GNN Experimentation Platform

This project is an interactive environment for experimenting with graph neural networks and combinatorial graph problems. It combines a static frontend editor with a Flask backend and model registry.

Module 01

Degree Prediction

Predict node degree from structure. Includes training setup, complete model metrics, and interpretation of why some models hit exact matches while others drift.

Module 02

Minimum-Cycle Prediction

Predict shortest cycle length through each node. Includes training details and analysis of why cycle-sensitive models separate from baseline message-passing models.

Module 03

Cage Generator

Generate candidate cage graphs with search and RL. Includes queue constraints, checkpoint coverage, and discussion of practical interpretation when RL metadata is limited.

Why This Work Matters Overall

Graph-structured tasks appear in chemistry, planning, recommendation, and network analysis. Having one environment where multiple graph objectives are implemented side by side lets you compare what is easy for standard message passing and what needs stronger structural bias. This helps turn model selection into an evidence-based decision rather than trial-and-error.

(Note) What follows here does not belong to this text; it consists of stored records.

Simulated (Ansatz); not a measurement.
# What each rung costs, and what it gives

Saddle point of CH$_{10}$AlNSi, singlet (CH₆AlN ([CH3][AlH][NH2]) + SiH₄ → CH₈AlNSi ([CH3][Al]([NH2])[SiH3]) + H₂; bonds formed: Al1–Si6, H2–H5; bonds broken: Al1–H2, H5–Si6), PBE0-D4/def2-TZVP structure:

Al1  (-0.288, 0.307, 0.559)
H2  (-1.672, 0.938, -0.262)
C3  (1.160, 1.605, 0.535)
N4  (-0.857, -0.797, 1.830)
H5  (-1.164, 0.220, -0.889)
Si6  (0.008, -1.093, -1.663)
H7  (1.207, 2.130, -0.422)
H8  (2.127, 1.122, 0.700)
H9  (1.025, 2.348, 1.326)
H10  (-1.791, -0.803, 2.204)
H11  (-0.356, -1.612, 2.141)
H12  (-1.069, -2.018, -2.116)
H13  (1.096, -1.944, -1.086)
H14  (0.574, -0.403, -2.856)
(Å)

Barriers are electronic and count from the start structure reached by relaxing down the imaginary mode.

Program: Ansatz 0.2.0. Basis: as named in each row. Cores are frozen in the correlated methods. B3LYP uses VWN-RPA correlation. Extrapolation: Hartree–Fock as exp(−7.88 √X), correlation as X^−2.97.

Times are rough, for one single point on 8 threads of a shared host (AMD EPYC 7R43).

The degree task acts as a low-level sanity check, min-cycle tests whether the model can capture cycle structure, and cage generation stresses constructive search under constraints. Together they form a progression from node regression to structure-aware reasoning and controlled generation.

Why Model Performance Differs

Not all tasks reward the same inductive bias. Degree prediction can be solved well by architectures that aggregate local neighbor statistics, so some models saturate quickly. Minimum-cycle prediction requires stronger cycle-sensitive representations, where models with explicit cycle-related structure (such as Loopy variants) can gain a large advantage.

Training dynamics also matter: best epoch can differ dramatically across models, indicating each architecture has a different stability region. Comparing MAE, MSE, and exact-match accuracy together is important because each metric highlights a different failure mode.